Wonders in Hong Kong

I can’t believe I am saying this, but I miss Hong Kong.  I miss the bookstores.

Nick Hornby and the terrible Bill Bryson are very popular among the bookstores here in Cologne.  But try look for Kurt Vonnegut or Norman Mailer in their English books section, it’s more difficult than finding a grocery store that is open on Sunday. 

Page One is my favorite bookstore in Hong Kong.  Its collections of classic and comtempory literatry, art, economics, etc… are impressive.  And if you cannot find what you are looking for, they’d be happy to place an order for you – without additional charge.  

I know, I should use Amazon, or better yet, imporve my German at the speed of light so that I can read Stefan Zweig in his native language.  On second thought, I’d prefer the first option.  But here is the thing, I found buying stuff online scary.  Pretty ironic for a person who spends most of her waking time in front of a computer.

So, can someone knock some senses into me please?
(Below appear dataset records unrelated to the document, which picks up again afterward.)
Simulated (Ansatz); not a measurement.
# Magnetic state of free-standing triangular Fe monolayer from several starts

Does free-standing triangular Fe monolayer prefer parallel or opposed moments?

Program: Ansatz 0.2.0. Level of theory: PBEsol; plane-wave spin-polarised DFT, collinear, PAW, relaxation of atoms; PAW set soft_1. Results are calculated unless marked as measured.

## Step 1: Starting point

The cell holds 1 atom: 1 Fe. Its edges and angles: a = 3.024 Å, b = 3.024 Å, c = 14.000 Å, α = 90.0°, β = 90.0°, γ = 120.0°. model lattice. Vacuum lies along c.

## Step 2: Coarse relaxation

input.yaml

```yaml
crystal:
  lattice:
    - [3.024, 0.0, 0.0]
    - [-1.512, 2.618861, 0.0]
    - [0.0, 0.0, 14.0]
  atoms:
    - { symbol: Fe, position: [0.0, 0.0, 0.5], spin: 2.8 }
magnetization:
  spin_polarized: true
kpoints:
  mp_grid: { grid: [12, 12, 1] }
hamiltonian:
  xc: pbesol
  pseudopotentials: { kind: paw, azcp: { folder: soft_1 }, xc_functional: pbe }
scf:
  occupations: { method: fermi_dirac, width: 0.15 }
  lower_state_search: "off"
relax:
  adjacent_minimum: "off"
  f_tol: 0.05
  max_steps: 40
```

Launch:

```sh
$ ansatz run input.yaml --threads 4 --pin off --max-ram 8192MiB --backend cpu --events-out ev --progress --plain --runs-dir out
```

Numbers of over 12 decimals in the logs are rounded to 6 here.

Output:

For many tourists, Hong Kong is the perfect destination: it has everything for everyone.

Lan Kwai Fung for bar/pub hoppers; gigantic malls for shopaholics; New Territories for nature lovers; Disney Land and Ocean Park for kids and kids-in-the-heart adults…There is also beach, hills, antique stores await their explorers.  All these are exciting, for a while. 

There is another Hong Kong worth exploring – the street markets.  Not those near Central that cater to tourists, especially westerners.  I am talking about the wet markets, the street vendors that supply everyday necessities for local communities.  

I live in one of these markets, as a matter of fact.  And what I see everyday makes me respect my “neighbours” more and more.  Let’s not talk about big words such as “entrepreneurship”, they are just hard working people taking care of themselves and families.  They take pride in not living on the welfare system, they don’t need politicians’ “rescue”, they are not poor people living miserable lives as media usually depict them. 

They are happy and proud.  And why shouldn’t they? Self-pity never gets one far, they know that.  And I hope the media, certain orgainzations and the politicians know this as well.    

I know when it comes to education, what matters is the knowledge one gained, not a piece of paper stating that you have attended all the courses and didn’t fail single one of them.  But come on HKU, I’ve seen better souvenirs from my school days!

It’s already bad that you have to pick up your degree certificate days after the graduation ceremony.  You thought you were getting it at the ceremony – I mean isn’t it what the whole thing is about?  I know, there are many other things you can do at the ceremony – wearing the funny gown and hat, socializing with profs, classmates, taking loads of pictures- but that piece of paper should be included on the menu, don’t you think so?

And its even worse when you see them piling up against each other on a table, waiting to be claimed.  Caption: “cheaper by the dozen”.  Wholesale, that’s what this education is about.  Did I mention that it comes with a free plastic bag?   I remember my graduation ceremony from University of Toronto, I had a large envelope at least.    

I woke up early this morning – 6 am (a personal record since…I don’t remember, probably my college days.)  And boy did the peculiar question bother me!  Spoiler alert: it involves toothpick.

I was having Dinner with some friends last night.  After we finished, all of them reached out for the tiny little bamboo (or wood?) sticks.  Then the question struck me: Why?  Why pick your teeth at the dinner table, in front of all others?

What’s so charming about this little object?  I wondered for so long – since I got to Hong Kong, as a matter of fact.  They are in EVERY single Chinese restaurant.  You order take-out, they come with the chopsticks.  There is no escape.  Go to a Chinese restaurant tonight, I guarantee you that you will see at least 3 persons picking their teeth with them. 

Let’s not get caught up with their usefulness (I support dental floss), the puzzle is why?  Why is that when many Hong Kong people are bashing ill-mannered mainlanders, they themselves are picking teeth in front of a full house audience? This blind superiority found in many Hong Kongers puzzles me.  I wonder what they say about “double standards”. 

And toothpicks?  I will never understand them either.